The Biden administration confirmed Thursday that it is engaged in a "negotiations process" to free Wall Street Journal reporter Evan Gershkovich from a Russian prison, just days after Moscow said that it is open to a potential prisoner swap.
Gershkovich was arrested in late March and charged with espionage, a crime that carries a 20-year prison sentence. The United States appears to be quietly working with Russia to secure the release of Gershkovich and Paul Whelan, a former Marine who was detained in Russia more than four years ago.
"Given the ongoing work to secure Paul and Evan’s release, we will not go into details on the negotiation process," a State Department spokesman told the Washington Free Beacon in response to questions about the Kremlin’s claim earlier this week that a prisoner swap is on the table.
The State Department’s comments appear to confirm the Kremlin’s claims that it is discussing a possible prisoner exchange with American officials, potentially the second such swap in six months. Diplomatic channels with Moscow appear to be open even as Russia wages an unprovoked war on Ukraine that has drawn fierce condemnation from the United States.

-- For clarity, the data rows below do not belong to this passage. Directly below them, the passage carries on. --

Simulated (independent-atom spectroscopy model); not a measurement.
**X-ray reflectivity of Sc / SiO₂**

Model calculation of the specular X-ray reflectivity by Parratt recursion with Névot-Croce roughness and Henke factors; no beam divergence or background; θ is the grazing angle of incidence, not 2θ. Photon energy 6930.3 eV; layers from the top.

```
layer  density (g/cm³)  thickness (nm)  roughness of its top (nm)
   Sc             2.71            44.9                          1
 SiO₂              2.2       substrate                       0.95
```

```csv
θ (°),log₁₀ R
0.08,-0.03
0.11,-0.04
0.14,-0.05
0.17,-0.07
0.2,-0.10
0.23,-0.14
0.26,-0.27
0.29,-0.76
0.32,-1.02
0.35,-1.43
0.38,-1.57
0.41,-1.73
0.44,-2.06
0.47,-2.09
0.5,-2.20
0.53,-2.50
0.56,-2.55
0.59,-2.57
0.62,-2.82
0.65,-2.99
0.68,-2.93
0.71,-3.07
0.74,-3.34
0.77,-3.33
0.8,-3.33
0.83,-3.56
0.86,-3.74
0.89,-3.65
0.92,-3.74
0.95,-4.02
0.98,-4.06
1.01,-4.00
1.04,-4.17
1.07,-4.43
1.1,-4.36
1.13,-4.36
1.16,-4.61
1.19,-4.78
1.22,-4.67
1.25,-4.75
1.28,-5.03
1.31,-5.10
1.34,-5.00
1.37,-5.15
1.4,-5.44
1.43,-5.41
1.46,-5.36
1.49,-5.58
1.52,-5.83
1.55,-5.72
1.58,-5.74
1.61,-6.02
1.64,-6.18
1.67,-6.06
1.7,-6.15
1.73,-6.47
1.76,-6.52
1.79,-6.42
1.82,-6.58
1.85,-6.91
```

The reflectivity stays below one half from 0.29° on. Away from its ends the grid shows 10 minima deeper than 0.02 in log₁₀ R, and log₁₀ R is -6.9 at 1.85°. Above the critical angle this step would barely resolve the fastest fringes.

Women’s basketball player Brittney Griner was freed from Moscow late last year after she was arrested for carrying drugs into the country. In exchange for Griner, the Biden administration released Russian arms dealer Viktor Bout, known as the "Merchant of Death," drawing fierce criticism from Republicans who accused President Joe Biden of surrendering to Moscow. Whelan, notably, was not part of that deal and expressed shock that the Biden administration would leave him behind.
Russian spokesman Dmitry Peskov signaled that releasing both Whelan and Gershkovich is now on the table, but said negotiations must be carried out in secret.
"We have said that there have been certain contacts on the subject, but we don't want them to be discussed in public," Peskov was quoted as saying in a press call. "They must be carried out and continue in complete silence."
The U.S. ambassador to Russia, Lynne Tracy, was permitted to visit Gershkovich on Monday, the first time American officials were granted consular access since April 17.
A State Department official, speaking only on background, told the Free Beacon that the meeting was held at Lefortova Prison in Moscow, and that "Gershkovich is in good health and remains strong, despite his circumstances."
U.S. embassy officials, the State Department said, "will continue to provide all appropriate support to Mr. Gershkovich and his family, and we expect Russian authorities to provide continued consular access."
The State Department reiterated its belief that Gershkovich "is wrongfully detained and the charges against him are baseless." The United States is pushing for the "immediate release" of both Gershkovich and Whelan, the State Department continued, adding that "both men deserve to go home to their families now."
The White House did not respond to a Free Beacon request for comment on the prisoner talks with Russia, but said Tuesday that it continues to push for the release of both men.
"While we unfortunately do not have a breakthrough to share, we continue to pursue every avenue to secure the release of Evan Gershkovich and fellow American Paul Whelan," a White House spokesman told the Wall Street Journal.